TS: And they’re talented too.

LRB: Yes, very talented. Lara Hulsey was an amazing performer   She danced, she sang, she was an amazing writer and a great actress.  All of the women were. Lawanda Jackson is amazing in the lead in the play Run On Sentence.  Each of the characters in this play that Stacie Lents wrote is based on their lives. It was just interesting for each of them to have to slip into each other’s characters with their own personal stories. On that level, they ended up learning more about each of themselves within the group, which made them more dynamic as a theater company.  With Christopher Limber leading the charge, Run On Sentence was a great performance and they were connecting at such deep levels because it’s their own personal stories.  PPA is an organization that helps identify them with themselves, and in Run On Sentence, they really had to connect at deep levels because those were their stories. 

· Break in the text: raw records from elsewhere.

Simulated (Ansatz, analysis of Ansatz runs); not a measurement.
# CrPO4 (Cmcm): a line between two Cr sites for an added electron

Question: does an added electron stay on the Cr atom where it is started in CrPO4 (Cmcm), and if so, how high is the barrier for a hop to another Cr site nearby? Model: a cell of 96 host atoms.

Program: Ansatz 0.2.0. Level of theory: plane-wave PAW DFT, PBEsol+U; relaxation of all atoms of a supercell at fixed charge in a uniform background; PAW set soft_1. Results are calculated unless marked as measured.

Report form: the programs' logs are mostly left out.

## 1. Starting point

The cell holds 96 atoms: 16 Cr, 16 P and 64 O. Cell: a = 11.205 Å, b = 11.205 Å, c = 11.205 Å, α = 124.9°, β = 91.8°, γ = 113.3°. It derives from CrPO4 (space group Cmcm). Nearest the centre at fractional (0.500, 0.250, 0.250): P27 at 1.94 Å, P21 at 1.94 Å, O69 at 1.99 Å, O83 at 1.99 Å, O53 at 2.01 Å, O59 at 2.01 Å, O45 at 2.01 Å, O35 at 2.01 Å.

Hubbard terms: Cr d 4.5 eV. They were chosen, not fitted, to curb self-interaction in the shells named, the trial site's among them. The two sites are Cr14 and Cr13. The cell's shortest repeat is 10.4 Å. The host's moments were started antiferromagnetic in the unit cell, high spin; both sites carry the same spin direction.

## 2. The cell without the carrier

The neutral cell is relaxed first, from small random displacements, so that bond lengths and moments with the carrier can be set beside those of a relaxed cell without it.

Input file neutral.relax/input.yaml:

TS: I remember some of these crimes from the news. Many of them got a lot of press. I recall Lawanda, the young woman who shot her boyfriend in the hallway at Sumner high school.  I remember when that was in the news. It was quite a while ago.  Also Tessa, the woman who let a college professor molest her child. I remember that horrible story in the news as well.  During the midsection of the film, you interview six women about their crimes. What about the other six women? Did they not want to talk about their crimes? 

LRB: It would’ve been a three hour film, so I had to pick and choose and those were the six that we focused on as far as their stories and backgrounds. 

TS: And you even go back and visit some of their families. Was there anybody that you wanted to visit or interview that was not cooperative? 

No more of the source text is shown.